Saquan Dowery, Jr. and his dad stopped by Next Door to pick up some books. Dad says they're making little Saquan smart.
"He's two, but he can tell you his birthday, he can tell you his mom's phone number, and I give that solely to us reading to him more," says Dowery, Sr.
The pair like to read together whenever they can.
"I feel like the actual reading of a book is kind of dying out," Dowery, Sr. says. "But you know, it's essential. If you can't read, then you can't function in everyday life."
And the staff at Next Door feel the same. Children who can't read at grade level by third grade are four times less likely to graduate high school, according to the Annie E. Casey Foundation.
"Research has shown that children that grow up in homes that have books do much better when they go off to school," says Jackie Shanti, Next Door's Books for Kids program manager. "Their brains are developing so fast and reading is aiding in that language development. But not only the language development, but also the socio-emotional connection between parents and their children and their babies."
For those reasons, the staff at Next Door host a free community library every Thursday afternoon. It's not like your standard library — these books are donated and don't need to be returned.

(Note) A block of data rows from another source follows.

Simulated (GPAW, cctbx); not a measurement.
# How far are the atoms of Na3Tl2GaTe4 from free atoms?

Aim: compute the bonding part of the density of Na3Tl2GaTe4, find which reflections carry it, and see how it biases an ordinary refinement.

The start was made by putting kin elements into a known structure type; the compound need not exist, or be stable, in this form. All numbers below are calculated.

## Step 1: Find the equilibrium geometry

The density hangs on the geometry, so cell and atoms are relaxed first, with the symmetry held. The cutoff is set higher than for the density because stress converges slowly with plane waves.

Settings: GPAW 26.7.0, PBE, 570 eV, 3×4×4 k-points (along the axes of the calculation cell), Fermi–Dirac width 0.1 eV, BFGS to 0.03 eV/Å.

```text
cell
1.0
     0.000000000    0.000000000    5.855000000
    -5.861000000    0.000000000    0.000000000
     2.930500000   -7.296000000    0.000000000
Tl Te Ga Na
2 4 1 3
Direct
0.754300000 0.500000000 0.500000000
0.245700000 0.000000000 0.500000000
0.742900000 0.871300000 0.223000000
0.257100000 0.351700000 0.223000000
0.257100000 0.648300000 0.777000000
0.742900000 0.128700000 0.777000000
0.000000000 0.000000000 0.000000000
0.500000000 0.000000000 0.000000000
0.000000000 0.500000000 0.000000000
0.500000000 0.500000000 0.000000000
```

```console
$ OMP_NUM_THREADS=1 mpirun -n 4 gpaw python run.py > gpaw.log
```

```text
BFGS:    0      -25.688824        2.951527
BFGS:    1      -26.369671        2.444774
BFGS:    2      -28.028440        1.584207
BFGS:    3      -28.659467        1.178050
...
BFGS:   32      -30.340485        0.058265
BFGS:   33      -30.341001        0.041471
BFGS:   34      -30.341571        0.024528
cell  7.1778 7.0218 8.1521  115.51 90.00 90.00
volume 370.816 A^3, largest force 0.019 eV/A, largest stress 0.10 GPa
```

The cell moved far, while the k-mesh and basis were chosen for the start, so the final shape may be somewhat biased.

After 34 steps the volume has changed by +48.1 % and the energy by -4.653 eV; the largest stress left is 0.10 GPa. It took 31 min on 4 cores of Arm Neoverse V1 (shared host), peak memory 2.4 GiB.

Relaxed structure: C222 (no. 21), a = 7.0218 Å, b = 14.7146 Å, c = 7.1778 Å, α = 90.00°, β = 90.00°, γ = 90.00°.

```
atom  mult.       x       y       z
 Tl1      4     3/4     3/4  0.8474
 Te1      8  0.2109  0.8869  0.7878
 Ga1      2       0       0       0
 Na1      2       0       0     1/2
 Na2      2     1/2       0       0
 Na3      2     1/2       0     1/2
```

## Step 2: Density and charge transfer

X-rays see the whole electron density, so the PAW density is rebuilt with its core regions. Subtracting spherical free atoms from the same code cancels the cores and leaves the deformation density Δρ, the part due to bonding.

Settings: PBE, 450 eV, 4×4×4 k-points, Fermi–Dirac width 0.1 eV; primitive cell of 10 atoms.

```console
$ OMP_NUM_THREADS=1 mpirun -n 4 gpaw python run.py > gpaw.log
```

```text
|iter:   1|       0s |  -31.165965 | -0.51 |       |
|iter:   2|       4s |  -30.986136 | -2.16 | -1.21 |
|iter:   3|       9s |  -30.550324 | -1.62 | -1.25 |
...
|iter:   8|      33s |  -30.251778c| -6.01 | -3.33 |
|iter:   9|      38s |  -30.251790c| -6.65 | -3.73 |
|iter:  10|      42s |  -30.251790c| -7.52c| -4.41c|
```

"We have books for children from birth all the way through our readers that are adults. We have all kinds of books, not just children's books," Shanti says.
Because whatever your age, Shanti and Next Door want one thing from you...
It's a promise Dowery, Sr. is happy to keep.
"Thank you, keep it up, I know it's a tough fight," is his message to the staff at Next Door. "But it's a fight that has to get fought and you know, we appreciate it."